The United Nations Working Group on Arbitrary Detention has found the Government of Togo violated international human rights law by imprisoning Irish national and businessman Abdoul Aziz Goma. Responding to a legal petition filed by Freedom Now and the law firm McKool Smith, the UN concluded that there was no legal basis for Goma’s arrest and that his rights to assembly, association, and a fair trial were infringed.
“We welcome the Working Group’s decision,” Freedom Now Legal Officer Adam Lhedmat said. “Abdoul Aziz Goma has spent nearly five years in prison without a trial, while repeatedly being subjected to reprehensible acts of torture and mistreatment. We call on the government to abide by the Working Group’s decision and release him immediately.”
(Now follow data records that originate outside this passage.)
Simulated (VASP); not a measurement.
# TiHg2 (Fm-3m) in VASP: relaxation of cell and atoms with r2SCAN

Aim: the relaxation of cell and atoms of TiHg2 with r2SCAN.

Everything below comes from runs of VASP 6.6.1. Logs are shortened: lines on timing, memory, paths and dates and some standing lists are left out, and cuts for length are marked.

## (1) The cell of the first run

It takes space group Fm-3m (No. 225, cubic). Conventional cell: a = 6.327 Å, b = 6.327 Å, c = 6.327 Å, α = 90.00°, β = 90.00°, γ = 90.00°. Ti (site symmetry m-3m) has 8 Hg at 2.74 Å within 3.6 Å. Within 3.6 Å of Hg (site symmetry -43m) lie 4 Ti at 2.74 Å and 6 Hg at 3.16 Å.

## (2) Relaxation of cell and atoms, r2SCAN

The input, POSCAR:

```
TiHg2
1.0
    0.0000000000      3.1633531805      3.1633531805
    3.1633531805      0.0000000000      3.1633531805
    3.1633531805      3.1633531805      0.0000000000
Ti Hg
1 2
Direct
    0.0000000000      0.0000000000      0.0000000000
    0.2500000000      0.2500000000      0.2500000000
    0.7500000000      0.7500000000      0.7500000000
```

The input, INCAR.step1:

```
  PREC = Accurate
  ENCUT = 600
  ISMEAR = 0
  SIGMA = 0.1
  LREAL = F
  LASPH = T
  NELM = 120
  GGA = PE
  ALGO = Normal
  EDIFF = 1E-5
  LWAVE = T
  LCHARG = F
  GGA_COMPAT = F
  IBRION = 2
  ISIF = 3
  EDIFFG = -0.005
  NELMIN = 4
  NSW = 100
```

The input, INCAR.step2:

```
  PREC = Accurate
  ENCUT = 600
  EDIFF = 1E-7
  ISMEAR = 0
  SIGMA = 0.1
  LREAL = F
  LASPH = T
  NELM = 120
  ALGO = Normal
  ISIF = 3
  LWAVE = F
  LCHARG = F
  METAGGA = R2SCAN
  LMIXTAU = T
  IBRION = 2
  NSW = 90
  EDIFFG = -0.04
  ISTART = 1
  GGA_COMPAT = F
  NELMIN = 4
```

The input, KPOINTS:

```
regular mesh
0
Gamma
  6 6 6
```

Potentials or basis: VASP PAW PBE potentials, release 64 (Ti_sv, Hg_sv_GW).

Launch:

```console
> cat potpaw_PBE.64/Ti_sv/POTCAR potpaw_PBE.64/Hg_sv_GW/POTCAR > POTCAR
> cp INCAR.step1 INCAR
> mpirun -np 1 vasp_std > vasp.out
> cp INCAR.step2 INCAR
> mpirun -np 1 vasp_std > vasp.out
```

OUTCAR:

Prior to his arrest, Goma made regular business visits to Togo. His most recent trip was in November 2018. On December 19, 2018, Goma received an unexpected call from a friend residing in Accra, Ghana requesting help for eight young people who had traveled from Accra to Lomé, Togo and were stranded as they were unable to reach their local contact. Although Goma did not know these individuals, he decided to help them and contacted a friend who agreed to take them in. He also provided them with money to assist in their return to Ghana. Goma later learned that the individuals were originally from Togo and were in Lomé to participate in a peaceful protest march surrounding the then-upcoming elections. However, the protest never occurred due to a government crackdown. The eight individuals finally reached their local contact the following evening and moved to a hotel. Goma never saw them again.
On the evening of December 21, 2018 Goma was arrested on the streets of Lomé by a group of armed men in plain clothes, later revealed to be members of the Special Intervention Unit of the Gendarmerie (U.S.I.G). The armed men assaulted and then handcuffed Goma and his companions. They were taken to the headquarters of the special police where they were again physically assaulted and continued to be mistreated into the next day. Goma was handcuffed to a car and then a tree and beaten until he vomited blood and passed out. He ensured repeated beatings and torture for two weeks.
Goma appeared before the public prosecutor 10 days after his arrest and informed of the charges against him, which included aggravated disturbance of public order, willful destruction of public property, criminal conspiracy, and undermining the internal security of the State, but was not presented to a judge for another two weeks. The charges of destruction of public property and undermining state security were later dropped. At no time during these events did Goma have access to an attorney or contact with his relatives.
In October 2020, nearly two years after his arrest, Goma was granted his first access to lawyers, who requested provisional release. This request was denied by the court without any justification. The court subsequently ordered an official inquiry into Goma’s allegations of torture, which nearly two and a half years later has still not taken place.
On January 20, 2022, Goma was transferred from a secret prison at the National Gendarmerie of Lomé, where he was held since June 2020, back to the Civil Prison of Lomé, where he remains incarcerated. The Civil Prison of Lomé is meant to house 600 prisoners, but is currently home to more than 2,000. During his detention, Goma was typically only fed once per day and often not at all.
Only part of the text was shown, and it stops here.